I had my wires crossed before, and the lookup tables are actually only in the thingtop section, and the heat loss through the walls is defined by the equation.

I can't actually see much difference in you code and this, and so possible this is already calculating it on a cell-by-cell basis and I have simply been misinformed?

[Nicole]

Hi Mick,

The difference that I can see is when you say "Toutlet{leftWall1}=oldTime(T);" and then use Toutlet, whereas I simply used T directly in the gradient expression. I'm afraid I'm not sure what your extra step is doing, whether Toutlet will be a field of an averaged value on the patch?

So, see if my logic is right: You are using Toutlet which is at the previous time step, therefore an actual value for the gradient is calculated, whereas my code used T directly, therefore I used the gradient as a function of T (at the current time step).

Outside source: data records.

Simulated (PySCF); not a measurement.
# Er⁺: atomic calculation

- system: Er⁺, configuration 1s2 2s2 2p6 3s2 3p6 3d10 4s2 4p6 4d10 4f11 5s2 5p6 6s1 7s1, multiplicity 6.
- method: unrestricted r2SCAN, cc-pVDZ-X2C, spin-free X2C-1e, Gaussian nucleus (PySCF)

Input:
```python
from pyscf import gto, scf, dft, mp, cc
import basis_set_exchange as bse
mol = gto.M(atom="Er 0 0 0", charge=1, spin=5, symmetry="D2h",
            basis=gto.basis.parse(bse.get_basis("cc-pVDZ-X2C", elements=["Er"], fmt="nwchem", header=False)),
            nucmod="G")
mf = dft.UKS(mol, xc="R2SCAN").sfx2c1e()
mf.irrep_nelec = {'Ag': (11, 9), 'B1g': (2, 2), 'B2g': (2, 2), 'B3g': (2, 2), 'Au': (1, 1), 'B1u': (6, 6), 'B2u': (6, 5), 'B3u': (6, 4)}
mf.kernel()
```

Perhaps you can use Toutlet at the old time for the if statement condition (if this will introduce a small enough error) and then T directly in your gradientExpression equations?

[mick223]

Hi Nicole,

The reason for the extra expression "Toutlet{leftWall1}=oldTime(T)" is to ensure that oldTime(T) is used rather than just T, the reason being that when the solver uses multiple iterations, it will by default use the result of the last iteration rather than the values at the last time step. This is an issue, as meltFoam iterates several times for each time step.

So to you, does it appear that it already does calculate the heat loss on a cell by cell basis? And so each cell has it's boundary condition calculated using it's own average temperature. To me it seems that it should function the same as your code does already.